We got a lot of questions from customers on performance. The application is slow and we want IBM to help. Usually the first question is whats slow and nobody knows. The application was written with no builtin monitoring at all. The product monitoring can be useful but sometimes application specific metrics are much more useful.
IBM WebSphere eXtreme Scale includes monitoring but I met with Tom Lubinski from SL.com at QCon and he said that all samples should create MBeans and thus be monitorable. Many customers simply copy samples so this would mean more customer applications would have monitoring. So, here is the PureQuery Loader for WebSphere eXtreme Scale with monitoring.

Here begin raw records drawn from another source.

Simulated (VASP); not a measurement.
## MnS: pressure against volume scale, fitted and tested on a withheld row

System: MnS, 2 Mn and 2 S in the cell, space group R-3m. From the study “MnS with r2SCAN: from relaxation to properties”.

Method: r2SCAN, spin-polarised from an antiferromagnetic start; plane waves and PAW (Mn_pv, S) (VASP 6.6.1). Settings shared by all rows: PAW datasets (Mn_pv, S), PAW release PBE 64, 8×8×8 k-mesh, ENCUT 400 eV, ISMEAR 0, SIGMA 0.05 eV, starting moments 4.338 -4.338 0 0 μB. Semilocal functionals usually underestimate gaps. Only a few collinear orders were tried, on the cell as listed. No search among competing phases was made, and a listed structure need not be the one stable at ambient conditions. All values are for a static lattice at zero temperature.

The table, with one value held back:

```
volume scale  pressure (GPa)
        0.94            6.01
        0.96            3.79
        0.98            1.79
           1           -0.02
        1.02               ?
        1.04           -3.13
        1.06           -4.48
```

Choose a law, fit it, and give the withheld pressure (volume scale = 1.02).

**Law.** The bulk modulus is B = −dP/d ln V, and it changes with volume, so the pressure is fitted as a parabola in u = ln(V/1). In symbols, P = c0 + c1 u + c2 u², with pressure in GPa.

I create a single MBean for each Map in a JVM. This MBean tracks statistics on the Loader for that Map. The purequery Loader uses classes from the purequery.jmx package but you can modify your Loader to make the same calls and get the same monitoring. You can do this with your own Loader pretty easily. Typically, add 3 calls for the start time, log exceptions and log the time in the operation.
I used JConsole to just connect to a container or test JVM and then I can see the beans for each Map, click on attributes and there are all the statistics. Here is an example of what it looks like in JConsole
You can see how many of each type of operation happened, how long the min/avg/max time is in milliseconds. How many exceptions? The string of the last exception and so on. This is very useful and adds almost no overhead to the running application. This kind of instrumentation in your application will save you a lot of time when performance isn't what you expected. It's easy to add, adds almost no performance overhead (when done with fast code, no sync blocks and so on). Just do it.
I'm in the process now of modifying the Chirp sample application to have MBeans for the client side/agent calls the application uses and the Loader code above. It makes the application much more demo-able as well as easier to find issue when they arise.
The source code for the instrumented PureQuery Loader with some framework classes are attached here.
New version which is thread safe: Download JMXLoaderSampleV2
Old version which had thread safety issues, sorry I was lazy :) (remains to compare with updated one)
I'm a fan of JMX, but I haven't found an out-of-the-box way to automatically persist metrics over an extended period for long term trending, forecasting, etc.
Is there a missing piece of the puzzle out there that lets me capture selective (and aggregated) JMX stats into a persistent store (file, database, RPC, whatever)?
Posted by: Mike Burke | December 03, 2009 at 08:03 PM
You should really make the code threadsafe. There are some serious issues and some minor ones.
A Serious one:
public long getAvgTimeNS() {
if(count.get() > 0)
{
return totalTimeNS.get() / count.get();
}
This will fail if the counter is reset between the first and the last line. Because the counter would then return 0.
A Minor one:
minTimeNS.set(Math.min(minTimeNS.get(), durationNS));
You should use compareAndSet in a for loop to make sure you don't miss any updates.
There are also some small inconsistency windows where you can get crazy readings because the reset functionality is not atomic.
Posted by: Kasper Nielsen | December 07, 2009 at 09:46 AM
I did those deliberately except for the / 0 one. People complain if its synchronized given there is only one MBean sometimes. I'll upload a new version.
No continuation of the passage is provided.